Kelly’s Kids keeps maturing

Like its audience, Kelly’s Kids is growing. The children’s clothier is expanding its catalog circulation and mailing frequency to become a true multichannel merchant.

In January the Natchez, MS-based company mailed 1.5 million copies of a 40-page book. That’s a circulation increase of about 40% from its previous mailing, a 40-page book distributed in June 2005. And whereas nearly all of the June 2005 mailing went to customers and sales representatives — almost exclusively women who sell the apparel at home parties — this time around about one-third went to rented names.

What’s more, by this summer Kelly’s Kids hopes to be mailing its catalog monthly, rather than every December and June. The company sells its proprietary line of apparel exclusively.

As part of its renewed focus on prospecting via print, the book was redesigned. “Now we are focused more on model shots and more descriptive copy,” says general manager Carol Follmer.

Founded in 1982, Kelly’s Kids has always produced some sort of print marketing vehicle — starting with brochures, then expanding to catalogs. But only recently has the company made a major push to sell direct to consumers other than via sales representatives.

“They came to us about a year ago inquiring about what it takes to create a true catalog program,” says Lois Boyle, president of Mission, KS-based direct marketing consulting firm J. Schmid & Associates, which worked with Kelly’s Kids on the catalog relaunch. “And in an effort to go multichannel they thought that the catalog/Internet concept made sense.”

Kelly’s Kids launched its Website in late 2003; in December 2005 it redesigned the site to coincide with the relaunch of the print catalog. The Website now accounts for about 10% of overall orders, about twice that of the inaugural site.

“The Website was originally used only as a support tool for the home-party business,” Follmer says. “We have not yet started a Web campaign to start driving potential customers to the site.” The company does plan to do so as part of its future PR campaign, she adds.

Follmer estimates the catalog average order size at $150-$200, comparable to that of Web and home-party order, and the average price point at about $32. “The average order size is generally higher because clothes are most often bought in sets,” J. Schmid’s Boyle notes. Kelly’s Kids catalog items are presented in “collections” designed for mixing and matching.

Still catering to moms

Follmer says that the company’s push into catalog sales should not threaten its more than 1,000 sales representatives. “Primarily we want to increase brand recognition in the national market,” she says. “We will continue to promote the home-party business and filter new leads to our reps.”

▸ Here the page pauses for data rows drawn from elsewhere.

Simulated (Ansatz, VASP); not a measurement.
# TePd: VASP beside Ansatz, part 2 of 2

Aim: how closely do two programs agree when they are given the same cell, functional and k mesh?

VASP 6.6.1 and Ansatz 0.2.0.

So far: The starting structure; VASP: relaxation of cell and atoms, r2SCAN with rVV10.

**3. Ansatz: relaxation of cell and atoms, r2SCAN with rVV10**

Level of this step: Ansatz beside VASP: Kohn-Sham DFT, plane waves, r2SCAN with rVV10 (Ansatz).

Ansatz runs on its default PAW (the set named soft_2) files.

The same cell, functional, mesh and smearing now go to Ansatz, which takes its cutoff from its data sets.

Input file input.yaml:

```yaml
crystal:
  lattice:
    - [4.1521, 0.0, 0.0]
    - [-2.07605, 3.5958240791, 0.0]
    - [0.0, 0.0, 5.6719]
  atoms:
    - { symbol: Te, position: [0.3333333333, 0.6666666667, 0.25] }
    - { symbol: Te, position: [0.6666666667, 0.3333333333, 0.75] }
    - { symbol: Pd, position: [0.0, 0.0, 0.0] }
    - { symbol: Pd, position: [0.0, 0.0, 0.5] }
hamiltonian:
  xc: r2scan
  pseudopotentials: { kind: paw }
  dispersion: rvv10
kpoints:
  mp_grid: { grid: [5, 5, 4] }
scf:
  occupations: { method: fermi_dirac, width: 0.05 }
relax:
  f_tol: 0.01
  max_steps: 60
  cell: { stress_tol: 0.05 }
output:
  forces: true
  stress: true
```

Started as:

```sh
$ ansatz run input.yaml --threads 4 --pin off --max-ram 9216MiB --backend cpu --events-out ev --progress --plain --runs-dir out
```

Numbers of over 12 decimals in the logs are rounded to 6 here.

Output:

The sales reps maintain their customer bases. Catalogs shipped to representatives’ customers are coded with a rep-specific source code to ensure that the reps receive credit for those orders.

“The most important thing to know about Kelly’s Kids is that we cater to moms,” says Follmer. “Our business model allows for stay-at-home moms to work as sales reps and make commissions on the clothing they sell.”

Follmer says the average Kelly’s Kids party has about 10 customers, including the hostess, who receives free clothing for sponsoring the event.